The UN, what a gang.

The United Nations continues to slide down the moral slope. Now, we're finding out that the "oil-for-food" program was a scam. Not only did the UN itself skim a ton of money off the top (a billion bucks to "administer" the program), but they refuse to say where the money is, what kind of interest is being paid, what banks benefit, what Iraq was allowed to purchase, and what companies sold what goods to Iraq. This article from last Friday's NY Timeshas some interesting stuff:

http://www.nytimes.com/2003/04/18/opinion/18ROSE.html

Since its inception, the program has overseen more than $100 billion in contracts for oil exports and relief imports combined.

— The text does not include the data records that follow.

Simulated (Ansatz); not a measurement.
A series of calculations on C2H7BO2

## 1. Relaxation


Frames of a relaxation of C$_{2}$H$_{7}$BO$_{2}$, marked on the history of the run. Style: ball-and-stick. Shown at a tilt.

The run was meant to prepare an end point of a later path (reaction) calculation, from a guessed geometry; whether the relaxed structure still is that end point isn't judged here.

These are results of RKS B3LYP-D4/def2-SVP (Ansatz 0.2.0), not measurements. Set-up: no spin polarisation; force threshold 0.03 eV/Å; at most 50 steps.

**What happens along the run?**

According to staff members, the program's bank accounts over the past year have held balances upward of $12 billion... the oil-for-food program has evolved into a bonanza of jobs and commercial clout. Before the war it employed some 1,000 international workers and 3,000 Iraqis. (The Iraqi employees - charged with monitoring Saddam Hussein's imports and distribution of relief goods - of course all had to be approved by the Baath Party.)

Bureaucratic lags notwithstanding, putting a veil of secrecy over tens of billions of dollars in contracts is an invitation to kickbacks, political back-scratching and smuggling done under cover of relief operations.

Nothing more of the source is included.